Task 3: Comparison with Speaker-Generated Properties

Introduction

From a cognitive point of view, there is little doubt that salient properties of a concept are an important part of its “meaning”, and subjects show a remarkable degree of agreement in tasks that require enumerating the typical properties of a concept: a dog barks, has a tail, is a pet, etc.

Psychologists have been collecting “feature norms”, i.e., speaker-generated lists of concepts described in terms of properties, for decades now.

A particularly large and well-articulated list was recently made publicly available by McRae and colleagues:

McRae, K., Cree, G. S., Seidenberg, M. S., & McNorgan, C. (2005). Semantic feature production norms for a large set of living and nonliving things. Behavioral Research Methods, Instruments, and Computers, 37, 547-559.

The list can be obtained as described here.

Task Operationalization

We operationalize the property generation task as follows.

We focus on the same set of 44 concepts used in the concrete noun categorization task.

For each target concept, we pick the top 10 properties from the McRae norms (ranked by number of subjects that produced them) and use them as the gold standard set for that concept. Given the ranked output of a model, we compute precision for each concept with respect to this gold standard, at various n-best thresholds, and we average precision across the 44 concepts. We limit ourselves to the top 10 human-generated properties of each concept since, for about 10% of the target concepts, the norms only contain 10 properties (for one concept, snail, the norms list 9 properties).

The provided evaluation script, by default, reports average precision at the 10-, 20- and 30-best thresholds.

Property Expansion

The properties in the norms database are expressed by phrases such as tastes sweet or is loud, resulting from manual normalization of the subjects' responses (McRae et al. 2005, p. 551). Thus, we face two problems when determining whether a property generated by a model matches a property in the norms: First, all word space models we are aware of produce single orthographic words as properties, and these have to be matched against the phrases in the norms. Second, we need to undo the normalization of McRae and colleagues, so that, say, loud, noise and noisy will all be counted as matches against property is loud.

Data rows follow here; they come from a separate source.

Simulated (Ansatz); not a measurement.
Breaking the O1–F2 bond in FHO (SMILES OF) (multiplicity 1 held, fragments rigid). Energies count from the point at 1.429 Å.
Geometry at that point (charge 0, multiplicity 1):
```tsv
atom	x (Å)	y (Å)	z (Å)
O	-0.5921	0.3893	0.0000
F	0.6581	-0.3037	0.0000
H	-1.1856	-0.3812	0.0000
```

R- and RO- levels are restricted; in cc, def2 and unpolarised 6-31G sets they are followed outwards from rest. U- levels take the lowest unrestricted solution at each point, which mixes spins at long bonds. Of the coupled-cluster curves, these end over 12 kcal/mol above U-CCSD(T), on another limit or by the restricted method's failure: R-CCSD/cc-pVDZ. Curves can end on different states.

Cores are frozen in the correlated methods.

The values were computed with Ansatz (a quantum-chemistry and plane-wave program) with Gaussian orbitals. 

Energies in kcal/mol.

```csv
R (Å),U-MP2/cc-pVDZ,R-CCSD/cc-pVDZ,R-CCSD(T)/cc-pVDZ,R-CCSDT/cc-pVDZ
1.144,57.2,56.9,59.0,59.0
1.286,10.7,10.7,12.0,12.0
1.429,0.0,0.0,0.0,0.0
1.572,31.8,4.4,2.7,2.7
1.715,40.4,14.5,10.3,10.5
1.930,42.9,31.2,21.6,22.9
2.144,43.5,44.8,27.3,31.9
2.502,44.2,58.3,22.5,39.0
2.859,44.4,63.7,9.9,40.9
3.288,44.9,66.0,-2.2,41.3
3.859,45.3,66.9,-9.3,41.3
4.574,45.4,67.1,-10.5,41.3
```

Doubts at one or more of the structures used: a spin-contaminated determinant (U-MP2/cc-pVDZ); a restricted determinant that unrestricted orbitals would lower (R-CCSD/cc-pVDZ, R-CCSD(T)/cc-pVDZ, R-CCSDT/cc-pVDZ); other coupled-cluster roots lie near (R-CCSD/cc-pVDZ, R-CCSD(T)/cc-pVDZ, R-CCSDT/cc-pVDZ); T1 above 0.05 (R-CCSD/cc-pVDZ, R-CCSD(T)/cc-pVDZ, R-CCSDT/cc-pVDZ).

We dealt with these issues by generating an “expansion set” for each of the top 10 properties of each of the 44 target concepts, i.e., a list of single word expressions that seemed plausible ways to express the relevant property. The expansion set was prepared by first extracting from WordNet the synonyms of the words that constituted the last element of a property phrase (red in is red), and then filtering out irrelevant synonyms by hand while adding other potential matches, including inflectional and derivational variants (leg for legs and transport for transportation, respectively), as well as other semantic neighbours or closely related entities (lives on water was expanded to aquatic, lake, ocean, river, sea, water).

While we recognize the somewhat subjective nature of the expansion operation, we have no reason to think that matching against the expanded set introduces a bias in favour or against any specific model.

When evaluating against the expansion set, there is the possibility that a model will match a property more than once (e.g., matching both transport and transportation). In these cases, we count the top match, and we ignore the lower ones (i.e., lower matches are not treated as hits, but they do not contribute to the n-best count either).

Gold standard and evaluation script

NB: on March 7, we made a small correction to the property expansion file; if you downloaded the archive before this date, please download it again

This archive contains the gold standard (with property expansions as described above) and an evaluation script that computes average precision at various n-best thresholds.

Detailed information about the script can be accessed by running it with the -h option:

evaluate-against-expanded-props.pl -h | more

In short, if you can organize the output of you model in a file, say output.txt, with lines in format:

concept property score

then you can run the evaluation (against the gold standard set with expansions generated as described above) as:

evaluate-against-expanded-props.pl expanded-props.txt output.txt

We provide this script to have a common benchmark when comparing models, but we also encourage you to explore the McRae et al.'s database for other possible ways to evaluate the models.